A breakdown of the result is provided in Attachment 1. Currency amounts in this announcement are
denominated in Australian Dollars, unless otherwise specified.
During the past half year, $9.8 million of investment realisations were achieved at no less than book
value. The majority of this capital inflow has been used to reduce the Company's borrowings.
The Managing Director of Keybridge, Mark Worrall, said: "The Company has been working towards
selling two of its most significant assets over the past six months. The first of these sales successfully
completed a few days ago and has resulted in loan repayment proceeds to Keybridge of
approximately USD2.4 million. Assuming the sale of the Company's other remaining significant
aviation interests are concluded on the terms as we presently expect, this will allow Keybridge to
repay its debt facility in full. This resultant debt-free position will in turn allow the Company the liberty
to make decisions about its future, be it to continue an orderly wind down process or to determine a
new investment strategy for Keybridge."
Investments
As at 31 December 2012, the written down value of the Company's investments by asset class was
as follows:
|
$m |
% of total |
Aviation |
33.4 |
49.0% |
Property |
11.9 |
17.4% |
Lending |
11.3 |
16.6% |
Infrastructure |
7.0 |
10.3% |
Private equity |
4.5 |
6.6% |
Shipping |
0.1 |
0.1% |
|
68.2 |
100% |
Attachment 2 includes a summary of the performance of the Company's investments by asset class.
Balance Sheet
The following is a simplified balance sheet for the Company as at 31 December 2012:
|
$m |
Investments |
68.2 |
Cash-on-hand & Other Assets |
1.7 |
Liabilities |
(26.6) |
Shareholders' Funds |
43.3 |
This level of shareholders' funds equates to net tangible assets of 25.2 cents per share.
As at 31 December 2012, approximately 67% of the Company's total assets were denominated in US
Dollars and approximately 9.1% was denominated in Euros. The balance is in Australian Dollars.
The terms of Keybridge's present debt facility do not allow the Company to hedge these foreign
currency assets. The Company has partially mitigated this situation by denominating its corporate
borrowings in US Dollars; however the Company is still long in US Dollars and Euros.

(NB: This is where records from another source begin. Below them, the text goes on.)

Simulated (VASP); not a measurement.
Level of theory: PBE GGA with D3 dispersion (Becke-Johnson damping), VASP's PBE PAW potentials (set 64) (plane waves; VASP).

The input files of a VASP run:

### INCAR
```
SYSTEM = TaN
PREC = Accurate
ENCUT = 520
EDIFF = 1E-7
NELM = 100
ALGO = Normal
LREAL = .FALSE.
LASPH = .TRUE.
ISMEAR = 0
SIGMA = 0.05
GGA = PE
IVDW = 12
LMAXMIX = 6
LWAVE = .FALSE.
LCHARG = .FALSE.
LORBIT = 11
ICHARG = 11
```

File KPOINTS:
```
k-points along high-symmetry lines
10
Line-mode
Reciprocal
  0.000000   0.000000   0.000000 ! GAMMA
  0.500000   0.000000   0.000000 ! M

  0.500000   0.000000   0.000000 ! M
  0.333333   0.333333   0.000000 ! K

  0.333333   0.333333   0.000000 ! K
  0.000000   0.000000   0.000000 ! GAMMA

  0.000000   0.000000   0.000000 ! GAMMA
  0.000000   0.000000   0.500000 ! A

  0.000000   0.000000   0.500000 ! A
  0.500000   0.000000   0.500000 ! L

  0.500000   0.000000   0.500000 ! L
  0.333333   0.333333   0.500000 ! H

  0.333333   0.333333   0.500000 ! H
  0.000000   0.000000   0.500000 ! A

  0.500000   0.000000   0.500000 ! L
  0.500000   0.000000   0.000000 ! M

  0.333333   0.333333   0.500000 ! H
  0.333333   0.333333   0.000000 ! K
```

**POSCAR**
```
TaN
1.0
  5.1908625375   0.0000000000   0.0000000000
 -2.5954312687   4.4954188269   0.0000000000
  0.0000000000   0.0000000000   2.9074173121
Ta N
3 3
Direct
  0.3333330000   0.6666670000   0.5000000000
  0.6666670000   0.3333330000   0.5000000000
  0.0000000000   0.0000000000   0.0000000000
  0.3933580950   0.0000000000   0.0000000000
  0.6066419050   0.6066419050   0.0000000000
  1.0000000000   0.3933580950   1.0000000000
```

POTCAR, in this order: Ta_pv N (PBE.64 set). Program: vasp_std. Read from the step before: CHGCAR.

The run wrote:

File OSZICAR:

Because there is this unhedged component of foreign currency assets, Keybridge's profitability and
shareholders' funds will vary with changes in the value of the Australian Dollar against the US Dollar
and, to a lesser extent, the Euro. For example, over the past six month period, the Australian Dollar
appreciated in value against the US Dollar but depreciated against the Euro, leading to a small overall
net decrease in value to the Company. As at 31 December 2012, exchange rates were: AUD1.00 =
USD1.03845 and EUR0.78662.
The following is the net position in each currency of the Company's balance sheet as at 31 December
2012:
Currency |
Assets |
Liabilities |
Net |
US Dollars |
38.1m |
27.0m |
11.1m |
Australian Dollars |
25.3m |
0.7m |
24.6m |
Euros |
5.5m |
- |
5.5m |
Cash Flow
Management of cash continues to be a key focus. With cash investment income forecast to reduce in
line with realisations of income-generating assets in order to repay bank debt in full, the Company will
revert to a reliance on cash reserves to meet operating costs until a decision is made on the future of
the Company.
To assist in cash flow management, the Company will do all that it can to continue to reduce its
operating costs over the next six months, and borrowing costs will cease assuming the debt will be
fully repaid by March 2013.
Corporate Debt Facility
Over the last six months, Keybridge reduced its outstanding corporate borrowings by $12.8 million in
Australian dollar equivalent terms (including an unrealised gain of $0.9 million) from $38.8 million to
$26.0 million at 31 December 2012. As at the date of this release, following receipt of further cash
inflows, the balance of the facility is USD24.95 million. The Company has now satisfied its required
payment milestone due by 28 February 2013 and has no further interim milestones to achieve,
pending the maturity of its corporate debt facility on 3 June 2013.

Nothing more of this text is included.